As you probably know, since last March, we walk twice a week in the Surrey Hills. During our walks, we come upon various manmade or topographical features. There are many sudden deep hollows in the land, which I can imagine might be ‘sink holes’ from a time long past. Nature has reclaimed them and trees and brambles abound.

Sometimes we see concrete buildings that might have been some sort of lookout during the war, though it isn’t always obvious why they were placed where we see them.

One of the more obvious features we see are the dew ponds. These look as though they might have been built in the 1960s, but apparently they date from the 19th century. They are large round ponds, usually close to major paths, which one could imagine being filled with water. Some are in fact full of water still. (Sadly some have rubbish in like discarded coffee cups and sandwich wrappers).

They were apparently created for stock to be able to have water nearby. Looking at the height of the walls, they must have been for cattle, unless sheep were a lot taller or more adventurous in the past!

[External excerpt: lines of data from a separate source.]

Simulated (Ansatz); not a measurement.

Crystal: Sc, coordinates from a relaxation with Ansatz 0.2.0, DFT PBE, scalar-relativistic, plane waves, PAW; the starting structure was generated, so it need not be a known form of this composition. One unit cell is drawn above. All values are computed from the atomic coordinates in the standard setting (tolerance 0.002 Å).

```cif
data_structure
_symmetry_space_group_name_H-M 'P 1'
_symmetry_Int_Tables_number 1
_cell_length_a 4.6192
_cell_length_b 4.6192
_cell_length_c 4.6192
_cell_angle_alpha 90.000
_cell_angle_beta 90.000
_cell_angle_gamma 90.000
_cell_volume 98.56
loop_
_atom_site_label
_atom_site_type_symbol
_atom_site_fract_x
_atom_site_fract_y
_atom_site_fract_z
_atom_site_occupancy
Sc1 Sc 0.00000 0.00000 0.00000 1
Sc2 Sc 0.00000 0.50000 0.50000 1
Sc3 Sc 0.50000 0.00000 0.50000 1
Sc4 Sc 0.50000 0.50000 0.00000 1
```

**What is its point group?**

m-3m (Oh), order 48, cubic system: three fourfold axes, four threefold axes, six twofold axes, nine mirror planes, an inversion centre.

I could also envisage that they may have been a place from which farmers and stockmen could conveniently carry water to animals nearby.

Here’s a picture of one that we see regularly. We use it as a marker for the fact that it’s nearly time to stop for a coffee! So it’s a very welcome sight a couple of hours into our walk. You can see it’s at a cross-roads. I think the tracks you can see were probably made by ‘dirt bikers’ who we occasionally meet on the better surfaced paths around the North Downs Way.

We are immensely thankful that we can walk in these interesting and peaceful areas from home, without having to get the car out. It has helped us throughout lockdown, and with physical and mental health too. In the past 12 months the ability to plan and control at least one aspect of our lives has been so important, and we feel for those who have no garden, or walking options.

What a relief to think that as of next week there will be a little more that we are allowed to do, so long as we don’t immediately go into a third wave.

Keep safe, keep well, and hang on for the last few days of ‘stayathome’ lockdown 2.